Probabilis: 2014

Monday, December 29, 2014

NFL Playoff Picks 2014-15

The NFL Playoffs start this weekend, and the top seeds (NE, DEN, SEA, and GB) are appropriate (representing 4 of the top 5 teams in Pyth (the lone missing team being Kansas City, who disappointingly didn't make the playoffs)), and these teams are heavily favored.

Saturday, December 27, 2014

Creating an NCAAF Model as a Function of Stadium Size

My ~~friend~~ ~~roommate~~ colleague (who's also my friend and roommate), "Stan Hooper", suggested that a decent model for predicting college football game outcomes would be rating teams based on the sizes of their stadiums.

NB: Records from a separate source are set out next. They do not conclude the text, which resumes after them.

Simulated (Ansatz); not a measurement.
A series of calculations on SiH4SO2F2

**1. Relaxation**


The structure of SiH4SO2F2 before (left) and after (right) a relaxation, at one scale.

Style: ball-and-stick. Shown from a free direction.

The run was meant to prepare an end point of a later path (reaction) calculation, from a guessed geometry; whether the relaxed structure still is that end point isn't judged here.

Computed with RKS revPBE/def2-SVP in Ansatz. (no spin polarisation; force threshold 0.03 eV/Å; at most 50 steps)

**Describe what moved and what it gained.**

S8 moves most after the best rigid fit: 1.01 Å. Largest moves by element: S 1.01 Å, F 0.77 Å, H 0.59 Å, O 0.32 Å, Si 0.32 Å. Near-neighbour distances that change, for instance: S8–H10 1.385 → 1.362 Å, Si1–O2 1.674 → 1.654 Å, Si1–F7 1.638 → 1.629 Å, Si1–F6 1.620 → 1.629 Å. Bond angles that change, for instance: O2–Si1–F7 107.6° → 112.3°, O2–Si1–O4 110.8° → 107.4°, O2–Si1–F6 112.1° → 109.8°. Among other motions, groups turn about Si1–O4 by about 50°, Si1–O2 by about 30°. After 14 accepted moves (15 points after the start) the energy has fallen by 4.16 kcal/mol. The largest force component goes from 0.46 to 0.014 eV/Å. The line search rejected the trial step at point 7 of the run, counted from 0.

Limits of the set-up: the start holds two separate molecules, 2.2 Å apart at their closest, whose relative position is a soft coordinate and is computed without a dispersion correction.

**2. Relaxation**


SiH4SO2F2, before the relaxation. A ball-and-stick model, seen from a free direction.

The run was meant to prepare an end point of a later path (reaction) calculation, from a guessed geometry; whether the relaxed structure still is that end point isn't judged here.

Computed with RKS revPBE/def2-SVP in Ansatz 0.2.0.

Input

I took the size of each team's stadium and predicted the winner of each game simply by which team had the larger capacity. I factored in home-field advantage by adding the average stadium capacity to the home team's stadium size (home-field advantage in terms of points is 3.5, which is approximately the average margin of victory by home teams (this season is 3.78)) in this equation.

On the season, the Home-Field Model predicted 60.96% of straight up winners. For comparison, my MDS Model predicted 71.71% correctly, and Vegas tabbed 75.11% correctly. Honestly I'm just relieved that a model created in 30 seconds by importing a Wikipedia page into a spreadsheet didn't beat the one I worked an entire semester on.

Monday, December 22, 2014

Kentucky is So Good They Broke My Model

The Matrix model uses a series of n x n matrices involving only wins and losses to calculate a "true" win percentage that factors in the strength of each team's opponents. There is a matrix for wins and a matrix for losses, which are then inverted, factoring in the total number of games each team has played, and then multiplied by an n x 1 vector that is each team's net wins (Note: n = number of teams (in NCAAB, 351)):

net wins = wins - losses

Each game simply is denoted by a "1". Therefore, the outputs of the win and loss matrices are bound between -1 and 1. If a team has a winning "adjusted" record, their rating is above 0; otherwise it's negative. I then standardize this rating to be analogous to win percentage, bound between 0 and 1:

i = initial Matrix rating; -1 <= i <= 1

i + 1 = i'

i' / 2 = f

f = final Matrix rating; 0 <= f <= 1

Kentucky has a rating of 1.005. As seen above, the final rating has an upper bound of 1. So the issue must be within the win and loss matrices themselves.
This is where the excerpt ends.